BBL PARTICIPANT: Paulina Magagula, Gamoloi, Limpopo Province

In a Nutshell

Through her participation in SocioTech’s Broad-Based Livelihoods (BBL) strategies to stimulate personal economic activity, Paulina Magagula from GaMoloi, Limpopo has added to her horticultural skills. She has found a community of supportive neighbours, and her orphaned grandchildren are not only benefiting financially and nutritionally from her efforts, but they are also learning from her example.

She says…


I grew up here in the 1950s. My family tried to farm (maize, cotton, dinawa beans) but it was not very successful. We needed water and there was none. Those were difficult days, but children are amazing in that no matter how hard life is, they always find time to play. I remember we played all sorts of silly games. Skipping, jiving, and sometimes fighting. We had a special ritual when you wanted to start a fight. The child who wanted to fight made two mounds of earth and said: “this one is your mother’s breast and this one is my mother’s breast” and then they would kick over the opponent’s mother’s breast. If the child who had been insulted refused to fight, they were a coward.

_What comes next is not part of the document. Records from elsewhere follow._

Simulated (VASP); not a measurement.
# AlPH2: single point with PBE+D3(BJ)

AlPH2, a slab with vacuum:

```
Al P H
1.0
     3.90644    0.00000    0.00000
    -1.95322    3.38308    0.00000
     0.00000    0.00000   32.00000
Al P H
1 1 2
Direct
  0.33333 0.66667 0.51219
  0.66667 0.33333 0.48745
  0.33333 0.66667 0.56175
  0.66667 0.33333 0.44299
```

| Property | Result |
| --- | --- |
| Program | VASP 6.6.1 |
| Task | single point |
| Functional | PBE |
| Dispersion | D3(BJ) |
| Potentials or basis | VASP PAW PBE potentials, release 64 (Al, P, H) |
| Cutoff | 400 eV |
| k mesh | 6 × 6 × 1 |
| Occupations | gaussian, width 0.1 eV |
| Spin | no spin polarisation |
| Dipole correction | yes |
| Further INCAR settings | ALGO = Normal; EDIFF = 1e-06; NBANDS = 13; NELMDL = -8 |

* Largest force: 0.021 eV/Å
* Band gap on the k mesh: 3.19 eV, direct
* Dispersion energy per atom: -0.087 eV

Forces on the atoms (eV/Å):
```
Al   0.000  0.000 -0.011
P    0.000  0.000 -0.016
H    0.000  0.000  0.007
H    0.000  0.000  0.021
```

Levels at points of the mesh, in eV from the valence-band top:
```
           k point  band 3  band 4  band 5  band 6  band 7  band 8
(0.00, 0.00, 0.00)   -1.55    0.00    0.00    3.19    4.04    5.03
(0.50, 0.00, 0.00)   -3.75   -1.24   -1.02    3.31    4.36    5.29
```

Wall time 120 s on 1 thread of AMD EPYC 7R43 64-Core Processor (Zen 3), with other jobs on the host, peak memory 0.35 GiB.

Even that ability to play when times are tough cannot always carry children through sorrow. I have four orphaned grandchildren. Two are still at school. After their mother passed away, I was stressed, and they were stressed. We were struggling financially and emotionally. The children started saying that they didn’t like school. When I asked them why they said it was: “because we are always failing”.  I think that recently things are starting to calm down and I am feeling some hope. They both seem a bit calmer and more able to focus at school. I think it is partly the influence of the garden. No child can study when they are hungry and before I joined the cooperative, we had no food. As an adult, hunger hurts, but we are used to it from many years of suffering. Watching a child go through the pain of hunger for the first time is agony.

"I want them to see that if you work hard, you can improve your life."

I joined the cooperative in 2020. I didn’t want to just sit at home and worry. I can’t just sit and fold my arms while my grandchildren are suffering. Life is still a struggle, but it is a lot better with the support I have found here in the cooperative. We are not only coworkers we are also friends. It is a very supportive space. We listen to each other’s problems, and we care for each other. No one goes home without food. Thanks to the techniques that we have learnt from Mama Di and Baba Cletus, the crops are growing so well. They are beautifully green and they taste so good.

I encourage my grandchildren to come and help me as I work. I think it is good for children to get their hands in the soil and learn where their food comes from. I want them to see that if you work hard, you can improve your life. Even if it is only a little bit of improvement. Every little bit counts. If you grow one cabbage or sell one bunch of spinach or one bag of tomatoes that is one less day of hunger. Even on a day when we sell nothing the support of the cooperative keeps my family alive. When I come here, I know that I will go home with something to eat – some morogo and tomato to make a relish to go with the bogobe (maize meal porridge).